Definition
Define positivity in terms of: $$\omega\geq0:\iff\omega(X^*X)\geq0$$ (This way it serves best for the GNS-construction.)
Problem
Given a C*-algebra $1\notin\mathcal{A}$.
Consider a linear functional $\omega:\mathcal{A}\to\mathbb{C}$.
Then one has the equivalence: $$\omega\geq0\iff\|\omega\|=\lim\omega(E)$$
Attempt
Reduce the problem to positive elements: $$\|Z\|\leq1:\quad|\omega(Z)|\leq|\omega(X_+)|+|\omega(X_-)|+|\omega(Y_+)|+|\omega(Y_-)|$$ Remember the estimate on norms: $$Z=\sum_{\alpha=0\ldots3}i^\alpha Z_\alpha:\quad\|Z_\alpha\|\leq\|Z\|$$
Now, how to establish a bound: $$A\geq0:\quad\omega(A)\leq\|\omega\|_+<\infty\quad(\|A\|\leq1)$$ (I found it in Bratelli & Robinson. Unfortunately, I don't understand it.)

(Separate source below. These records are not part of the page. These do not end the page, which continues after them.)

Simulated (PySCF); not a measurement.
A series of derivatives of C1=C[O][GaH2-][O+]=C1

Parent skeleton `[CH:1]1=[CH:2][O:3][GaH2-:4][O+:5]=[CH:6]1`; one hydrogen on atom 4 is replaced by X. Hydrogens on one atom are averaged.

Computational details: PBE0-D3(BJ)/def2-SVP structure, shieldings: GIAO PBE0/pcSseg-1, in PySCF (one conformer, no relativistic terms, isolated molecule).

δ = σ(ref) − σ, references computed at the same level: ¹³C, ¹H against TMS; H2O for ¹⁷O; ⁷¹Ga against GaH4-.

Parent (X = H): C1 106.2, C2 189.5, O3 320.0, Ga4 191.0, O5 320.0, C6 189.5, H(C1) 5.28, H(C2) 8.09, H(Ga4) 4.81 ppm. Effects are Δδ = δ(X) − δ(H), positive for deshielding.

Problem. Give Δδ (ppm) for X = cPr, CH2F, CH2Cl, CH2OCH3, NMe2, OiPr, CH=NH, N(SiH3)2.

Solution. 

Proceed with the overall enclosing inequality: $$|\omega(A)|^2\leftarrow|\omega(AE)|^2\leq\omega(A^*A)\omega(E^2)\leq\|\omega\|_+^2\leq\|\omega\|^2$$ (Beware for limessuperior as the square is not operator-monotonic!)
Especially one has: $\lim\omega(E)=\sup\omega(E)=\|\omega\|_+=\|\omega\|$
Attention
Meanwhile, I got it. Answers are still heartly welcome!! :)
Disclaimer
My excuses; meanwhile I understood the proof.
Proof
Assume for contradiction that: $$A_n\geq0:\quad\omega(A_n)\geq n\quad(\|A_n\|\leq1)$$
Consider the absolutely convergent series: $$S_N:=\sum_{n=1}^N\frac{1}{n^2}A_n\to S\in\mathcal{A}$$ (Remember that the positive cone is closed!)
By positivity one has an upper bound: $$S_N\leq S\implies\omega(S_N)\leq S$$
Then one derives a contradiction: $$\infty\leftarrow\sum_n\frac{1}{n}\leq\omega(S_N)\leq\omega(S)$$
(Remember that increasing positive elements increases norm!)